The group discussed resources both on and off campus. Students have access to nurse examiners, sexual assault crisis services and also Confidential Victim Advocates from the Office for Sexual Violence Prevention and Victim Advocacy on campus.
Services at Middle Way House are also confidential, Waller said.
Panelists explained both legal processes and IU’s conduct processes to the attendees.
The audience asked questions throughout the dialogue. Freshman Maddie Dederichs asked how resources and processes would be changed if the U.S. Department of Education’s proposed changes to Title IX policies go into effect.

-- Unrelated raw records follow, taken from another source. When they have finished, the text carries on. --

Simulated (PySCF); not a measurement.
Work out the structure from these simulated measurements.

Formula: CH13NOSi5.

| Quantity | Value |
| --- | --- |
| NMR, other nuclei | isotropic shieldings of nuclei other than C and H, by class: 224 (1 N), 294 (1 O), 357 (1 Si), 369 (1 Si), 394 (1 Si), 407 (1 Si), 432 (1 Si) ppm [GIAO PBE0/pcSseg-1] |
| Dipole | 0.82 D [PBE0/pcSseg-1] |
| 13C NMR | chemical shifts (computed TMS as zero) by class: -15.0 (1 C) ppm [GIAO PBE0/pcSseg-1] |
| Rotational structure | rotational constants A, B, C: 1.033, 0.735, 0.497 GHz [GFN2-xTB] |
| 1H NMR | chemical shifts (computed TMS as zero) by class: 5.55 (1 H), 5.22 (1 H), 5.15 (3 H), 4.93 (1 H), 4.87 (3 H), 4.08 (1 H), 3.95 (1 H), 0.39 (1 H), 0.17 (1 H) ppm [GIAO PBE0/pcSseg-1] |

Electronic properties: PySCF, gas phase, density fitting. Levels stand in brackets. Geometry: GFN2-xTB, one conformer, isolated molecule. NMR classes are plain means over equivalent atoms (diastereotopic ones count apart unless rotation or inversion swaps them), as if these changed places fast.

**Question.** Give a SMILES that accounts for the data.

Prevention resources and Confidential Victim Advocate services will continue if the proposed changes go into effect, said Sally Thomas, senior assistant director of victim resources at the Office of Sexual Violence Prevention and Victim Advocacy and moderator of the panel.
Panelists discussed the physiology of trauma and how memory works before diving in to how different marginalized groups are affected by sexual assault.
Waller spoke of the rates at which different minority groups are affected, saying, for example, Native American women undergo sexual assault at a much higher rate than white women.
“We need to have better, more inclusive services,” she said.
While the event focused on survivors, panelists also spoke of how they cope with their workload.
“Self care is crucial," prosecutor Becky Sharon said. "It is hard when you’re dealing with the worst moment of someone’s life all day every day, but you have to have hope.”
The conversation centered on the importance of finding balance.
“I do get reminded all the time how incredibly resilient people are,” Peterson said.
Panelists lauded the creation of this event as hope the systemic sexual assault climate on college campuses could change.
The panel was designed to create dialogue and promote understanding of what survivors go through and the resources students have, Townsend said.
“It’s important to see the emotional side of what survivors are going through,” Dederichs said. “It’s very important to keep reinforming yourself and hearing new ideas and new perspectives.”